The Hudson’s Bay Co. reported that its second quarter net loss from continuing operations rose to 462 million Canadian dollars, or $350 million, from 104 million Canadian dollars, or $79 million, and comparable sales were down 0.4 percent.
All subsequent figures are in Canadian dollars.
The loss included $150 million to write down the value of deferred tax assets. In addition, the company cited early discounting in the quarter, which ended Aug. 3, and store closures as impacting the results.
On the positive side in the quarter, HBC said Saks Off 5th saw comp sales up 3.4 percent, driven by new customer growth; Saks Fifth Avenue’s comp sales were up 0.6 percent, and there was accelerated growth in digital.
Second-quarter revenues totaled $1.9 billion, which includes a 19 percent increase in digital sales, driven by data-driven marketing, assortment balance and technology improvements.
Saks Fifth Avenue’s comparable sales grew for the ninth consecutive quarter. Significant categories with above trend growth included men’s, women’s ready-to-wear, handbags and beauty.
At the Hudson’s Bay department stores in Canada, comparable sales decreased 3.4 percent in the second quarter, a sequential improvement from the 4.3 percent decline in the first three months. HBC said its team continues to correct previous merchandise choices and modernize the marketing mix, which increased omnichannel customers. It also nearly doubled the digital growth rate from a year ago.
Saks Off 5th is in the early stages of a new strategy, which includes shifts to its buying, marketing and service model. In the second quarter, Off 5th’s comp increased 3.4 percent with notable gains in jewelry, women’s modern clothing and men’s classic apparel.
“We continue to concentrate on controlling the ‘controllables’ — serving our customers and lowering expenses and inventory while making strategic investments for our future,” said Helena Foulkes, HBC’s chief executive officer. “While we’ve progressed in simplifying the business and strengthening operations, the second quarter demonstrates that we are still in the early stages of what HBC can become. This quarter we responded as the market moved early to discount merchandise in both luxury and Canadian retail. Our digital performance was a standout with a sharp increase in growth as our changes in strategy, people and infrastructure are paying off. With the Lord & Taylor sale agreement, our focus is now squarely on Saks Fifth Avenue and Hudson’s Bay — businesses that have the greatest potential for HBC amid the consolidating industry.”

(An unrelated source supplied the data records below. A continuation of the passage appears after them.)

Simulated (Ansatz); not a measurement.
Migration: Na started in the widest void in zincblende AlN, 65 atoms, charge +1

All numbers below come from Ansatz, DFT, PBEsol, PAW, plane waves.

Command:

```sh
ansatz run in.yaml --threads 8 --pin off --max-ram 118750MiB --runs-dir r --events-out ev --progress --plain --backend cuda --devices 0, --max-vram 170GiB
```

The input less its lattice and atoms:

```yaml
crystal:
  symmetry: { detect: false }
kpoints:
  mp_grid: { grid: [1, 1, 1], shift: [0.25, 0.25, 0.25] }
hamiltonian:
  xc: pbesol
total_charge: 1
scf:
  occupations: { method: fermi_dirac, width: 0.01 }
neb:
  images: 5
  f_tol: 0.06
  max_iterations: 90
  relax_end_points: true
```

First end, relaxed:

In August, the company agreed to sell Lord & Taylor to Le Tote, pending Le Tote securing financing commitments for the full purchase price. The company will receive about $100 million in cash upon the transaction’s closing, a secured promissory note for about $33 million payable in cash after two years, and a 25 percent equity stake in the combined entity.
Foulkes continued, “Saks Fifth Avenue has been posting quarter-after-quarter of industry-leading sales growth by focusing on its ‘new luxury’ strategy, which includes merchandise and experiences that can only be found through Saks. The second quarter was bolstered by strong sales through the Fifth Avenue Club, our personal shopping service available in every store, and an acceleration in digital growth. The promotional activity in luxury was exceptionally intense in the second quarter and a notable change from the first quarter. For Hudson’s Bay, we are working to fix this business to recapture market share over time. Our merchants are modernizing our merchandise mix by exiting more than 300 unproductive brands, and adding 100 new and emerging brands to reset the fall assortment. We expect these changes may take time to resonate in the market. Finally, the positive change in Saks Off 5th’s performance demonstrates the power of a strategic shift in how we appeal to customers.”